The first is that this refendum was meaningless: the Supreme Court has confirmed it was legally required to take place but it had no ordained legal consequences, at all. None were specified. It was, legally, inconsequential.

Second, this shatters the myth that the Tories always have a plan: not only did they not have one, they had not even thought of the need for one.

And third, because no-one in any leave campaign published a manifesto nor did they make good the deficit.

As a result the vote on 23 June was for an inconsequential non-plan.

Now I am not denying its political significance: 52% of people were so disenchanted with the status quo that they voted to leave the EU. But that was not binding. And nor was it in any real sense meaningful. That's partly because this was opinion on one day. It's partly because we know the victory was secured by lying. It's partly because the margin was so small and the rest of the country need to be respected. But most of all because there was nothing to be bound by. Literally, that is true. At best there was an indication people wanted to leave the EU. On every other issue there was total silence: nothing at all.

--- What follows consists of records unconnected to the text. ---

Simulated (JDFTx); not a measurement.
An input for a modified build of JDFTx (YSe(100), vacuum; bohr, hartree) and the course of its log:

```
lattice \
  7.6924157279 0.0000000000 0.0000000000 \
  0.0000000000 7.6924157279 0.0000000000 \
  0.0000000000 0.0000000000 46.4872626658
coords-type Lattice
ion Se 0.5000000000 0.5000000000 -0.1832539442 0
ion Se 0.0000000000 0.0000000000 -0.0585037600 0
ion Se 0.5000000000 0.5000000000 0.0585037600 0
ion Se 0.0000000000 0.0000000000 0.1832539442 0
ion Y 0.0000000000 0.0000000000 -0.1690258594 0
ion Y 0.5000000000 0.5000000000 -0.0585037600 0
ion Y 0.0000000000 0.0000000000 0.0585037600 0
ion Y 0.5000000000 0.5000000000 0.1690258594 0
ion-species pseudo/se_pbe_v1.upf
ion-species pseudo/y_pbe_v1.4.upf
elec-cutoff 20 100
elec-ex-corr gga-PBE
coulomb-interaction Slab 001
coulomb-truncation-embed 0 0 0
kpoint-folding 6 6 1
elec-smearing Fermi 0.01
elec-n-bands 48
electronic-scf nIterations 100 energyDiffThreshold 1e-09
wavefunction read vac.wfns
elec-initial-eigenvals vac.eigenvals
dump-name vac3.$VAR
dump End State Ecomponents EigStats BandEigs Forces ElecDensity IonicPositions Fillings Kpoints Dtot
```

And that is precisely why all opposition parties are required to now demand a plan from a government that got us into this mess. And to say there will be no progress, no Article 50 notice and no negotiations until we know what the plan is. This is not defying the will of the people. It's upholding it. It is the government, without a plan or reason, that is still not being either logical or appropriate and is as a result letting the people of this country down.

Surely Labour can, at the very least, say this?

Can't it?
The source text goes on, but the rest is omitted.